The results of this exploration will be used to underpin a feasibility study on the economic potential of the project, it said.
“The company is actively pursuing existing infrastructure solutions that could provide the potential to fast track Wotonga into production,” the company said.
The company is planning to restart mining at Isaac Plains – which lies east of Moranbah – in the first half of 2016 at initial production rate of 1.1 million tonnes per annum.
The Isaac Plains project has open cut JORC resources of 5 million tonnes and a total resource of 30Mt.

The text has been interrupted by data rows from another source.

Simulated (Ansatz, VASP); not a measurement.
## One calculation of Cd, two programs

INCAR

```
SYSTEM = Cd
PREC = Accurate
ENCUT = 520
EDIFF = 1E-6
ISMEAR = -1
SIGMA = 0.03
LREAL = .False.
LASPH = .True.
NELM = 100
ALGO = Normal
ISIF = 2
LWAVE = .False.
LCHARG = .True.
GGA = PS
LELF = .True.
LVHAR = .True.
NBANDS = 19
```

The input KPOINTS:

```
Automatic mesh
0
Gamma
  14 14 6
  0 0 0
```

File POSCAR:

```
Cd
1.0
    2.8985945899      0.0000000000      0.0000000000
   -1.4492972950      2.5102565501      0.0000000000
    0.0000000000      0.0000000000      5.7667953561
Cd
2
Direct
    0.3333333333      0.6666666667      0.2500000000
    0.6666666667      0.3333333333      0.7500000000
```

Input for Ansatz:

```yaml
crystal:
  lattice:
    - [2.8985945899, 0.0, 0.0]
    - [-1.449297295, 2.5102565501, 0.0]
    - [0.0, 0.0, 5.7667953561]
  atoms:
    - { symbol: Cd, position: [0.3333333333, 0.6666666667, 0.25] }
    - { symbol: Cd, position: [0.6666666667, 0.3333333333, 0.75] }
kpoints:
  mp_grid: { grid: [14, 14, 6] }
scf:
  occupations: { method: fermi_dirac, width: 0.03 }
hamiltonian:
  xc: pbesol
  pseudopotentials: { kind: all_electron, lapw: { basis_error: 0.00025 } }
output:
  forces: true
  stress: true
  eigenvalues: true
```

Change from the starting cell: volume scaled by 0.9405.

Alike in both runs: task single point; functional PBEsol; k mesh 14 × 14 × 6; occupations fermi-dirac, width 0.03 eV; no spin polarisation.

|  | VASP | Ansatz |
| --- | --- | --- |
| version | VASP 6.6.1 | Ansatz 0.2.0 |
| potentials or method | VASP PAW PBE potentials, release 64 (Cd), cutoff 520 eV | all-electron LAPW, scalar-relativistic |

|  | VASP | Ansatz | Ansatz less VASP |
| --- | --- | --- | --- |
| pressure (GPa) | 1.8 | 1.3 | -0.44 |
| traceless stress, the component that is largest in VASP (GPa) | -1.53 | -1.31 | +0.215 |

Stanmore bought MDL 135 and the rights to a portion of the Wotonga MDL 137 project from Peabody Energy subsidiary Millennium Coal.
The total consideration of $7 million is comprised of an upfront cash payment of $2 million and two additional deferred payment mechanisms – $2 million upon grant of a mining lease and $3 million payable as a $1 royalty per tonne sold.
Wotonga was extensively explored by previous owners in the 1980s, with over 200 exploration holes drilled within the lease boundary.
The Leichhardt seam subcrops in the west with the seam dipping gently to the east. Importantly the shallow depth to coal results in attractive in-situ strip ratios starting at below 5:1.
Historical coal quality and knowledge of coal products from nearby operating mines indicate that Wotonga is likely to produce a medium volatile coking coal product with secondary coking or thermal products, resulting in a high total product value.